Red Rocks Amphitheater outside of Denver was slated to be one of the first music venues to implement Amazon’s palm-recognition technology for ticketless entry. (Photo by Corey Thompson, via Flickr, Creative Commons 2.0.)

Red Rocks Amphitheater in Colorado no longer plans to implement the Amazon One palm-scanning technology, after a campaign by musicians and activists to block the plan by ticketing service AXS and parent company AEG Worldwide, according to advocacy group Fight for the Future.

AXS announced the plan in September, saying at the time, “Amazon One will first be offered by Amazon at Red Rocks Amphitheater in Denver starting today, where AXS will deploy the first stand-alone ticketing pedestals including Amazon One, with additional Amazon One enabled venues planned to come in the future.”

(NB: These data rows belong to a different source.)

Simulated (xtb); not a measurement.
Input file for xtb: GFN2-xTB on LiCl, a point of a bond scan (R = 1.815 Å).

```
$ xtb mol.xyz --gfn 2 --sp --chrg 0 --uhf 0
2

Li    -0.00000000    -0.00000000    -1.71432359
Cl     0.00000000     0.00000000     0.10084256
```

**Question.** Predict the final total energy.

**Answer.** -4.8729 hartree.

In an open letter after the announcement, artists including Tom Morello (Rage Against the Machine, Audioslave), Kathleen Hanna (Bikini Kill, Le Tigre), and many others objected due privacy and security concerns.

“For many of us, concerts and live events are some of the most memorable and enjoyable experiences of our lives,” they wrote. “The spread of biometric surveillance tools like palm scans and facial recognition now threatens to destroy that, transforming these spaces into hotspots for ICE raids, false arrests, police harassment, and stolen identities.”

Fight for the Future quotes a representative of Denver Arts and Venues, which manages Red Rocks, saying that the organization hasn’t been in touch with Amazon for several months and doesn’t plan to implement the technology: “I’m not sure what the future of this technology is, but at this point it doesn’t involve our venues.”

Amazon One palm recognition technology as shown in a photo distributed by AXS announcing the plan for ticketless entry at Red Rocks last fall. (AXS Photo via BusinessWire.)

We’ve contacted Amazon and AXS for comment on the news, which was reported Thursday by Rolling Stone

On the Amazon One site, the company says the technology “was designed in accordance with Amazon’s long-standing privacy policies and controls, and is protected by on-device and cloud-based security measures.”

In an update on the campaign site, organizers called on others to follow suit: “Now AXS, AEG, other entertainment companies and venues everywhere must follow Red Rocks’ lead and immediately cancel all plans to use Amazon palm scanning and ban all biometric technology at live events once and for all.”

Amazon launched the Amazon One technology in September 2020 at the Amazon Go store in Seattle. The technology has since rolled out to a variety of locations, including its own retail stores and venues such as Seattle’s Climate Pledge Arena, which hosts the Seattle Kraken NHL team in addition to concerts and shows.